From this discovery, Thomas does not draw all the conclusions he should have regarding the possible nature of the tree of substances: he cannot bring himself (psychologically perhaps) to call the tree into question as a logical tool for obtaining definitions (something he could have done without going out on a limb), because the entire Middle Ages is dominated by the conviction (however unconscious) that the tree mimics the structure of reality, and this Neo-Platonic conviction also affects the most rigorous of Aristotelians.

It is clear, however, if we follow its inner logic, that the tree of genera and species, however constructed, explodes into a swirl of accidents, into a nonhierarchizable network of
qualia.
The dictionary dissolves of necessity, as a result of internal tensions, into a potentially orderless and limitless galaxy of elements of knowledge of the world. It becomes, in other words, an encyclopedia, and it does so because it was already in fact an encyclopedia without knowing it, an artifice invented to camouflage the inevitability of the encyclopedia.
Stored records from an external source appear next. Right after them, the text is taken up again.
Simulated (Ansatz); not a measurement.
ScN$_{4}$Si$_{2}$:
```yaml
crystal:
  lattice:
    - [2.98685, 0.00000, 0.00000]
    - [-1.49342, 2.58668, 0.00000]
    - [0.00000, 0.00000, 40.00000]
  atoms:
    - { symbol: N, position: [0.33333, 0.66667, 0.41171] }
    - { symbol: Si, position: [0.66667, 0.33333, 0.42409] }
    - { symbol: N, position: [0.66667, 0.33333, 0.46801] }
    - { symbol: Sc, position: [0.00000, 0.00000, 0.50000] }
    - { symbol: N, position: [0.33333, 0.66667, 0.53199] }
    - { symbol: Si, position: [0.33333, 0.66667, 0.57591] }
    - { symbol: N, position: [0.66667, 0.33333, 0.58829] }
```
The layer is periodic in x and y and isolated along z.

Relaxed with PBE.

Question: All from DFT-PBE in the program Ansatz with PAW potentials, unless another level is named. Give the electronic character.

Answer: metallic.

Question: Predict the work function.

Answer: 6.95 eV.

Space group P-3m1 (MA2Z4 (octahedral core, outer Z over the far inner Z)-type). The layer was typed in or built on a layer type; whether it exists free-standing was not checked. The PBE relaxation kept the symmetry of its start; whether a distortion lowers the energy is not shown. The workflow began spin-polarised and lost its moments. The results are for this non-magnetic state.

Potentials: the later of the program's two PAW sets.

1.2.2.  The Utopia of the Dictionary in Modern Semantics

We see a return to the dictionary model in the linguistics of the second half of twentieth century, when the first attempts appear to postulate or recognize—in order to define the contents expressed by the terms of a natural language—a finite system of
figures
possessing the same characteristics as a phonological system (based on a limited number of phonemes and their systematic oppositions). Thus, a
feature semantics
(features being primitive semantic atoms) was postulated, designed to establish the
conditions necessary and sufficient
for a definition of meaning, excluding knowledge of the world. In this way, in order to be recognized as a cat, something must have an ANIMAL feature, but it is not requested that it meows. These necessary and sufficient features are dictionary markers. Something along these lines was anticipated by Hjelmslev (1943[1961]) when he proposed to analyze the concepts corresponding to the twelve terms
ram, ewe, boy, girl, stallion, mare
through a combination of the
male/female
opposition and the assumed primitives SHEEP, HUMAN BEING, CHILD, HORSE.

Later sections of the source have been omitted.